Redrawn boundaries create a maze for the new housing minister
Rishi Sunak has just appointed Rachel Maclean as the sixth housing minister of the last twelve months. Maclean now faces an almost impossible challenge with boss Michael Gove – to reform the English planning system. The challenge has become even greater recently, with backbenchers flexing their muscles to defeat meaningful and positive reforms and constituency boundaries set to slice some Conservative majorities, or cut some MPs from Parliament altogether.
In the Chesham and Amersham by-election, the Liberal Democrats ran a campaign which openly criticised development in the Chilterns. On election night, Conservative candidate Peter Fleet was delivered a clear defeat by the Liberal Democrat candidate Sarah Green. One of the safest Conservative seats in the country, with a majority of 16,223 votes, had just been lost to a third party with a majority of over 8,000.
This defeat led to leading Conservatives laying the blame squarely with planning reform and HS2. Within days the party co-chair had written in The Telegraph that voters’ concerns had been heard “loud and clear” and that the by-election was a “warning shot” for the Conservatives in the traditionally Tory South of England.
The Chesham and Amersham by-election is not old news – it still gives us insight into how Conservative politicians act when their seats are perceived as more vulnerable due to planning reform or development concerns. This offers us a peek into what may await a Conservative government after the expected boundary review later this year. In the wake of the by-election, we saw Conservative politicians in open revolt over planning not because they necessarily disagreed so strongly with then-policy, but rather because they thought it threatened seats with even the very largest majorities.
The boundary review process has changed. Gone are the days of to-ing and fro-ing over boundaries due to the expected impact on the current Parliament. Instead, we can now expect the Boundary Commission’s proposals to be implemented without much contention providing there is not an election before July 2023. Parliament must be dissolved 25 working days before polling day, which means we will have certainty on these new boundaries towards late May or early June.
Looking ahead to the next election
If the new boundaries are adopted – which is likely – we will see the Conservatives left with far more marginal seats than they currently hold, and some of their MPs without a seat altogether at the next election. At the time of writing, Labour maintains a lead between 16% and 27%. The scene is clearly set for an extremely fraught path for any planning reform under a Conservative government.
Some big names in the party are expected to lose their seat – Ben Wallace, the current Secretary of State for Defence, will have his constituency split three ways – others such as Dominic Raab, the embattled Secretary of State for Justice who represents Esher and Walton, face a constituency that is due to be more marginal than in 2019.
It is likely that some of these big names could find alternative seats either because their current ones no longer exist or become unrealistic to hold onto, just last week we saw Mark Jenkinson switch out his highly marginal seat of Workington for Penrith and Solway where the Conservatives may expect a stronger result at the next election.

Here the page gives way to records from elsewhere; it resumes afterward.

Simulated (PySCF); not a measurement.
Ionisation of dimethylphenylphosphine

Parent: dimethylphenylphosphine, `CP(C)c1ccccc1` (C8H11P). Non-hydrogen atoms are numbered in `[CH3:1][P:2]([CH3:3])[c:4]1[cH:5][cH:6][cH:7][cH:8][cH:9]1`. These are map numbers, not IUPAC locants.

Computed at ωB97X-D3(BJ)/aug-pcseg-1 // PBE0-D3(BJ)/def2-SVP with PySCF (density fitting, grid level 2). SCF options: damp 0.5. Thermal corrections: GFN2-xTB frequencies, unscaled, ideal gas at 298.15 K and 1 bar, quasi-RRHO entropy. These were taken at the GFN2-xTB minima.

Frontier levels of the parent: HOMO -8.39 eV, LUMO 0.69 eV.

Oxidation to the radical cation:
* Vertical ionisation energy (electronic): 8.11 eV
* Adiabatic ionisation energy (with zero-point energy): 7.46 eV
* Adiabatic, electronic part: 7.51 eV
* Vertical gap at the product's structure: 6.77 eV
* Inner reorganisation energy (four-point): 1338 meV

While there is plenty of time for an upset before an expected election in 2024, and Conservative polling may yet improve, it is hard to see how a Conservative government can have a smoother time on planning reform under these new boundaries. Even with an 80-seat majority, once Tory backbenchers are concerned about development in their constituency the government will be hard pressed to find a path forward which both satiates housing demand and satisfies backbench MPs.
The future of the Conservative party and housing
These boundary changes come amidst a growing debate within the Conservative party over housebuilding. It may make sense strategically for the Conservatives to resist change in their constituencies in the shorter term, hedging their bets on existing homeowners who typically tend to oppose development, this calculation could guide some of the MPs who are more resistant to large scale housebuilding. However, some Conservative commentators have warned that the party faces a bleak future in the medium to long term with this path.
Home ownership, a key demographic indicator of a Conservative voter, is dwindling further among millennials and generation Z, along with their likelihood to vote Conservative. Commentators such as Robert Colvile argue that the shortage of homes will lead to lower home ownership, and in turn an increasingly unfriendly electoral environment for Conservative candidates.